Storage Developers Conference '06
As the chair of the SNIA Technical Council, I had the pleasure of introducing most of the speakers at this week's Storage Developers Conference in San Jose. We had over 300 people show up for the event which included plug-fests on iSCSI and CIFS as well as great talks on all sorts of storage topics for developers.
My favorite talk (slightly biased) was the 4 hour tutorial on ZFS given by Jeff Bonwick and Bill Moore. They covered nearly all of the features of ZFS and dug down into the design decisions and tradeoffs which the developers made in the process. They also related some interesting anecdotes to punch up the entertainment value and demonstrate some important concepts as well. One was about a firmware bug in an adapter that would periodically trash one side or the other of a set of mirrored disks. The bug was fixed by upgrading the adapter firmware, but in the mean time it initiated a new ZFS developer into the intricacies of possible sources of data corruption. Of course ZFS quite happily corrected the data and logged the checksum errors it was seeing all the while.
Another great talk was given by Paul Strong (formerly of Sun) now working at Ebay. Ebay is a big user of grids. They have 4000 servers arranged in a grid just to do the searches of items that their customers do every day. In order to handle the scale and reduce complexity they settle on a fixed configuration of storage to servers and then clone their way to scalability. Of course this introduces its own manageability problems. Paul says that they break nearly every commercial tools they try and test with the scale of the systems, so Paul is off designing his own Grid Management Console to solve the problem (sounds like fun). It has an AJAX driven user interface. They wrap a bunch of APIs in order to disaggregate the existing tools, and a new tool must replace 5 or 6 other tools before it is considered an improvement.
Speaking of scalability, we also had a talk from Joshua Redstone on Google's GFS filesystem. GFS runs in user space on a custom Linux kernel, but it completely abstracts away the inherent reliability problems that arise from using cheap, non-redundant systems with direct attached storage. Joshua showed some great pictures of the early Google data centers and how they have improved over time. They have upwards of 1000 machines in each filesystem cluster and pools of 1000 or more clients using that cluster to perform services. Their filesystems are more than a PetaByte each with greater than 10 GB/sec read/write load. GFS itself reminds me of a SAN filesystem (Like Sun's QFS), but the network is a straight ethernet with what they call Chunkservers providing the data on demand. The metadata is retrieved from a GFS Master (replicated), then the client accesses the data directly from the chunkservers. GFS handles Fault Tolerance and Data Replication as well as load balancing. They are working on a distributed GFS Master so that it does not become a bottleneck.

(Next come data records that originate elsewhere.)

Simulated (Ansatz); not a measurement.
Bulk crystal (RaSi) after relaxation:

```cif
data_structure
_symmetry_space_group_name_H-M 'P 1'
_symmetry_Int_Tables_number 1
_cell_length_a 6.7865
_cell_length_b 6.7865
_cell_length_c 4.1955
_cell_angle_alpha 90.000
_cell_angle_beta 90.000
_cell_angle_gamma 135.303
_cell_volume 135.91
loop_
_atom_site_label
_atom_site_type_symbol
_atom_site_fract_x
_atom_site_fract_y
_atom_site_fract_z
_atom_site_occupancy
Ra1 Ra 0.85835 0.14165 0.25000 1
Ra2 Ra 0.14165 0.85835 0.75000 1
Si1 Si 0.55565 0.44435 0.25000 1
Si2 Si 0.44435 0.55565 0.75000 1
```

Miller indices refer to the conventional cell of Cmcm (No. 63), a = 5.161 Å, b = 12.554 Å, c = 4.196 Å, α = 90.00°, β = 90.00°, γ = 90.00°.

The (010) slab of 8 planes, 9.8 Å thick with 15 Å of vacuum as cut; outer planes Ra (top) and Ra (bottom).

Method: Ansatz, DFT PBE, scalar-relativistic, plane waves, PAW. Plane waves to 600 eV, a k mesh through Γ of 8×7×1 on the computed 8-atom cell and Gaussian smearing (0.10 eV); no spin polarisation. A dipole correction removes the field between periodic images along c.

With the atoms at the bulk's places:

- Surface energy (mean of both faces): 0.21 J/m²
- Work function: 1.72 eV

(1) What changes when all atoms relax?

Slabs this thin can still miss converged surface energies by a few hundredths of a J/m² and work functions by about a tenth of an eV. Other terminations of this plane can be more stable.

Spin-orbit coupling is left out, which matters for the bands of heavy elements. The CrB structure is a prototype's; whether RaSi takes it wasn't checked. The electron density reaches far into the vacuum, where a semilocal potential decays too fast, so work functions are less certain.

There were many other good talks as well, including Marcellus Tabor describing Yahoo's design of their Storage Resource Manager for managing the large number of NAS servers in their environment. The slides from the talk are available to conference attendees, but after a few months will also be available to the public. The SNIA Technical Council and staff are already starting to plan the Storage Developers Conference for next year (likely in September again).